Data preparation for multiplication

The third aspect of DBCSR that was investigated was the preparation step that occurs before every matrix multiplication, found in the DBCSR routine make_images. This essentially subdivides each local sub-matrix into a 2D-array of `images', such that the global set of images is square, and thus suitable for Cannon's algorithm. For example, when using 6 MPI processes (arranged in a 2x3 grid), each process will have an array of 3x2 images, giving a total of 6x6 images globally. In addition, the first column and row shifts (pre-shifts) of Cannon's algorithm are performed. If a matrix is symmetric, blocks which are stored only once in the initial matrix are desymmetrized and stored twice as they may be sent to different processes. Once the destination (either local or remote) is determined, data is copied into buffers and sent to the recieving process. The recieved data in general will have come from a variety of different processes, and so the blocks are sorted into the correct CSR order and the index is rebuilt using the dbcsr_finalize routine, normally used for merging work matrices from multiple threads together.

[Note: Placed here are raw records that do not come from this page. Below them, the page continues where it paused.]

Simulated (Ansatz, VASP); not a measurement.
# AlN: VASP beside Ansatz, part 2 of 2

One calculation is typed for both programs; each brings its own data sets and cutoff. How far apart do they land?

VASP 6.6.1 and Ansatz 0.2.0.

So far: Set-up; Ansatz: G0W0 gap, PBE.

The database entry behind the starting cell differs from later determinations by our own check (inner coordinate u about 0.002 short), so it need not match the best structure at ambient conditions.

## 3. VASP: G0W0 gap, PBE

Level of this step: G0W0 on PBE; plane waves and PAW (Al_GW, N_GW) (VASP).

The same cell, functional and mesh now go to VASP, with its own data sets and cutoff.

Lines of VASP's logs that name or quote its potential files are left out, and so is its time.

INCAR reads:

Using the CrayPAT API to profile sub-regions within this routine the largest contribution to the runtime comes from dbcsr_finalize. A special case of this routine was written to account for the fact that rather than merging data from several threads' work matrices, we instead have only a single work matrix which contains unsorted blocks. We also avoid having to account for the case were the matrix being merged into already has existing blocks, since all the blocks making up the new image come from the MPI recieve buffer. As a result of this, and a number of other smaller OpenMP optimisations, results in a speedup in cases where there is more than one image (i.e. the number of MPI processes is not a square) - 8% faster for 128 MPI x 2 OMP, and 43% faster for 32 MPI x 8 OMP.

The majority of the time taken by the new finalize routine, and the routine used when there is only one image is taken up by sorting the recieved blocks into CSR order (first by row, then by column). This is currently done using an efficient quicksort, but only uses a single thread. A threaded sort (parallel mergesort) was implemented following [11] using the existing quicksort as the base case an the parallel merge from [12].

This gives poorer than expected results for typical list sizes of 10,000 elements (see table 2). One reason for this is related to the shared 'module' structure of the AMD Interlagos processor. If we run on the Magny-Cours processor, where every core has it's own FPU, instruction unit etc. we see much better performance (see third row of the table). In addition since we are sorting an array that has been written by MPI (i.e. a single thread), there is a penalty in accessing the data. If the data were written in parallel, so each thread has it's own portion of the array in cache at the start of the sort, better performance is achieved. However, this is not possible in practice and only serves to put an upper limit on the performance of the parallel sort. Larger array sizes give greater speedups (e.g. 2.78x on 4 threads with 100,000 elements), however, with smaller sizes such as 1,000 there is no speedup at all. With more work it might be possible to construct a heuristic on when to use the parallel sort (and with how many threads), but for now the CP2K sort has been left unchanged.

Table 2: Speedup vs CP2K sort on 1 thread (10,000 elements)

Threads	1	2	4	8
sort+merge	0.99	1.35	1.89	1.84
sort only	0.99	1.65	2.67	2.78
Magny-Cours	0.99	1.54	2.43	2.48
Parallel data	0.99	1.44	2.37	2.94